But when the main dike breached within a stone’s throw of his land, he saw a wave of water coming toward him. He had already moved 240 cows from his 500-plus herd at that point and, in that moment, he knew choices needed to be made quickly.
“As soon as it blew, I was in the yard here and saw a wave. It was like – oomph! – it’s here,” he said. “We had been trucking out all day.”
He, along with one worker and a couple who had become stranded, moved the calves to the heifer barn, which is on a bit higher ground. Water had been filling up under the barn, and it would eventually be filled with several feet of water – he shows the water marks along the side of a barn, and the top line is near his shoulder.
Thankfully, by the Thursday of the floods (Nov. 18), they were able to get a small jet boat to the farm and start rescuing the calves. Just a few at a time were moved to a trailer on a road, where they were trucked to farms in Chilliwack with open arms. Volunteers and veterinarians were ready with warm towels and hair dryers.
“When they left, they were a few weeks old,” he said. “They were really small.”
Some of them almost didn’t make it.
But one year later, those rescued cows are birthing a new generation of calves. On a blustery cold November morning, in the safe cover of the heifer barn, an interview with Phillips about flood recovery was interrupted by a very familiar farm sound.
Just a few feet away, one of the rescued cows was calmly, quickly birthing a calf of her own.
Graham hopped into action and helped pull out the calf and drag it to its mom’s head, where she quickly began bathing it. They don’t always need help, Graham explained, but this one was born up against a stall door so he wanted to give them a hand.

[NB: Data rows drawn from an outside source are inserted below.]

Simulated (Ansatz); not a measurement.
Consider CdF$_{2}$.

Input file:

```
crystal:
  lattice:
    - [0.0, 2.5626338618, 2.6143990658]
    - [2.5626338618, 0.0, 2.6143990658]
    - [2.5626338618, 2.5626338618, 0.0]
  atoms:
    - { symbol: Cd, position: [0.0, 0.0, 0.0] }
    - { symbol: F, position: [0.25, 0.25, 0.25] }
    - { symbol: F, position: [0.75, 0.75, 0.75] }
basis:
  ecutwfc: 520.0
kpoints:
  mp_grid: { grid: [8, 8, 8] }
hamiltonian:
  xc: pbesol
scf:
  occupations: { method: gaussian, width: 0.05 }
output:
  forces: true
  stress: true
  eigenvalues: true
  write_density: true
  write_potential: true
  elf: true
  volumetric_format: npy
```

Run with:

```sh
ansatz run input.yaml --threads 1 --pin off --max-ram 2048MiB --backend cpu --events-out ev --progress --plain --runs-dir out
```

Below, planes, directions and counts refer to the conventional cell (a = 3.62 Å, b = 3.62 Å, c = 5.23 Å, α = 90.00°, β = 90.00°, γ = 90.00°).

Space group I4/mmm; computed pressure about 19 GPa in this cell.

The birth was over in just a minute or two and the farmer quickly checked over the calf.
“It’s a boy,” he said, the grin on his face a mile wide.
The birth of a calf is always a special moment at a farm, but these dairy cows have already been through so much that it’s hard not to see the miracle.
Graham wasn’t alone that day. Farmers across the Sumas Prairie were moving hell and high water to get their animals to safety, using every method possible despite worried warnings from officials like the RCMP and the BC SPCA.
Graham lost about 200 of his 500 or so dairy cows. In total, the area’s dairy farmers lost 420 cows. On average, there are about 23,000 dairy cows on local farms.
About 630,000 chickens and 12,000 hogs also died in the floodwaters.
At the peak of the flooding, more than 1,100 farms were under evacuation order or alert, and 150 square kilometres of farmland was swamped. More than 6,000 dairy cows were temporarily moved to different farms to keep them safe.
Outside Graham’s heifer barn on Nov. 8, 2022, a winter wind was whipping over the prairie and the sun was shining. But on rainy days, Graham and other farmers are taken back to the days of flooding: the preparation and worry, the constant monitoring of the dikes and Sumas River, the instant floodwater when the dike breached, and the weeks of cleanup that followed.
It took a month to get the farm cleaned up enough to bring the Graham dairy herd home again and even longer to get the Grahams home.
And while the Disaster Financial Assistance program has yet to work out for Graham, like others, he said it was the initial outpouring of volunteer help that really got them on the road to recovery.
If he had to list them all it would take pages, he said, but he notes that local churches were extremely helpful, along with a large group of about 50 hunters and a group of students from Yale secondary.
At one point, there were about 100 volunteers on his farm, and he watched in awe as they shoveled mud and fixed things quickly and efficiently.
He and his neighbours do worry about where the next breach site could be, the next time a big rain fills the dike system or if the Sumas River swells to high levels again.
“We found the weakest link,” he said. “But it’s the rest that worries me.”
Lana Popham, minister of agriculture, toured some of the area’s farms on Nov. 8. She told media that most dairy and poultry farmers are now operating “back to normal” and the majority of annual field crops were planted as usual, but the sector is still “keeping its fingers crossed” for better weather this year.
In the meantime, life goes on at the Graham dairy farm, new calves and all.